Does your garden add significantly to the value of your home? It’s not a new question but one which has been given new light with research which suggests that buyers will now pay considerable more for the right garden ingredients
How important is your garden when it comes to adding value to your property?
Two new pieces of research suggest that with gardening becoming more popular than ever, a garden is increasingly one of the key factors in the minds of purchasers and does add significantly to property prices – as long as the garden has the right in-demand features.

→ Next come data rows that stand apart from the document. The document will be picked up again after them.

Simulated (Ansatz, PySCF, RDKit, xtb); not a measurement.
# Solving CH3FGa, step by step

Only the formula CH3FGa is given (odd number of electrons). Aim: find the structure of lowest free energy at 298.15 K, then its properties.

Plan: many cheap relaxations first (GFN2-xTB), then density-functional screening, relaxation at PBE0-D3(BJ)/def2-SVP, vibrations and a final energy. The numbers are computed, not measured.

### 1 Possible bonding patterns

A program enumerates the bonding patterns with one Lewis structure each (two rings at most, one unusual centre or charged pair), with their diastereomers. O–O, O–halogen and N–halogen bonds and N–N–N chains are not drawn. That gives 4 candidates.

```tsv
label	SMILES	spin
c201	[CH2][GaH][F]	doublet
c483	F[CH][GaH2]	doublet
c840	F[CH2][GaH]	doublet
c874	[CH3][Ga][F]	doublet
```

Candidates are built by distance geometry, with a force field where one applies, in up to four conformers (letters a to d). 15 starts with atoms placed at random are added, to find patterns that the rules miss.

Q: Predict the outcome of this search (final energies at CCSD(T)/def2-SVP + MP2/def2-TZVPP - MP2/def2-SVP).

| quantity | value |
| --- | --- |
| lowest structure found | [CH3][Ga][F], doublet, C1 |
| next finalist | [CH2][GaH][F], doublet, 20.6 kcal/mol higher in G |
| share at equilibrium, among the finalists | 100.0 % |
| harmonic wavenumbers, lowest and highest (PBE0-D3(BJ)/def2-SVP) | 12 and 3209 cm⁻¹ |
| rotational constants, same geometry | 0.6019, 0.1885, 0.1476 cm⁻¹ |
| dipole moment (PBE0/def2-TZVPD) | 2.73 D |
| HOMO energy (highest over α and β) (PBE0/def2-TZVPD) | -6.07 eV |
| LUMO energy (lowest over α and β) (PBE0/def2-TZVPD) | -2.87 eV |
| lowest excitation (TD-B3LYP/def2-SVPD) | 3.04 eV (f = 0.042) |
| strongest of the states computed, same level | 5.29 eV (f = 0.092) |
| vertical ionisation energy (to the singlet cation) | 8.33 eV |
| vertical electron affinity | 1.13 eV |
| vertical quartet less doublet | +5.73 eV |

Property expert Ian McKenzie said that buyers are now looking for certain things when it comes to gardens – and are prepared to pay for them.
The list includes:
- a south facing garden
- a good quality well kept lawn
- landscaped areas
- good quality decking and outside eating area
- an impressive front garden
“If you are looking to add value to your property, everyone looks at the interior decor and of course that’s important but increasingly gardens are becoming part of the buying decision-more than a few years ago. If you’ve a landscape garden, have a quality outside eating area and the flower beds have a wow factor especially when compared to neighbours for example then it can add ten per cent on to the value of your home.
So what’s on the wanted list now from buyers?
South facing gardens
One piece of research by insurance firm Direct Line said that estate agents and property experts have regularly highlighted the benefits of a south-facing garden.
They were thought to be more desirable because they typically are in sunshine for most of the day, making them warmer and brighter.
Less is more
The availability of outdoor space is at a premium, so you need to consider what you want to use the garden for and what type of buyers it might attract when you eventually come to sell. If it is a family home, it’s wise to maintain a grassy area for children to play on while a low-maintenance garden will be a top priority for busy city professionals..
Said Ian McKenzie: ”Most young professionals either want a low-maintenance garden for outside entertaining or a safe environment where the kids can play. In both cases, less is usually more.
Hiring a landscape gardener
It’s certainly worth taking the advice of a garden designer if you’re looking to increase the value of your garden and plan fundamental changes.
“It’s always worth showing the garden plan to a local estate agent, who can advise on whether it will improve your property’s saleability.
Patios and decking
A terrace is high up on most people’s wish list, so look at ways to step out into the garden on to decking or a patio. For a family house, you need enough hard surfacing to put a table and chairs out for six to eight people plus space for a barbecue and a few plants in containers.
“Buyers want somewhere relaxing for a barbecue or to entertain friends. It is another room really. A good terrace is known to raise the pulse of buyers. An outside room where you can eat, drink and entertain friends is always a winner.”
If you have the space, it’s tempting to add larger-scale features such as summerhouses.
“Summerhouses are always appealing,” says Mckenzie. “You won’t get much change from £3,000 or £4,000 but it is not such a massive expense and you will recoup it.”
First impressions count, so don’t neglect your front garden. Keep it tidy and well presented, and plant slow-growing plants that don’t need much maintenance. Invest in screening – perhaps a trellis or fence – to conceal unsightly wheelie bins.
A perfect lawn
It doesn’t have to be perfect but the value of a good quality, well maintained lawn should never be underestimated. “A good lawn is always in a buyers psyche so it’s worth getting it looked after or pepped up before you start to market a property.”
“There is a growing number of buyers moving out of the city who dream of owning a kitchen garden and keeping chickens. If the hard work has already been done then there’s an increasing number of buyers who are believers in self-sufficiency and want almost live off the produce from the garden.”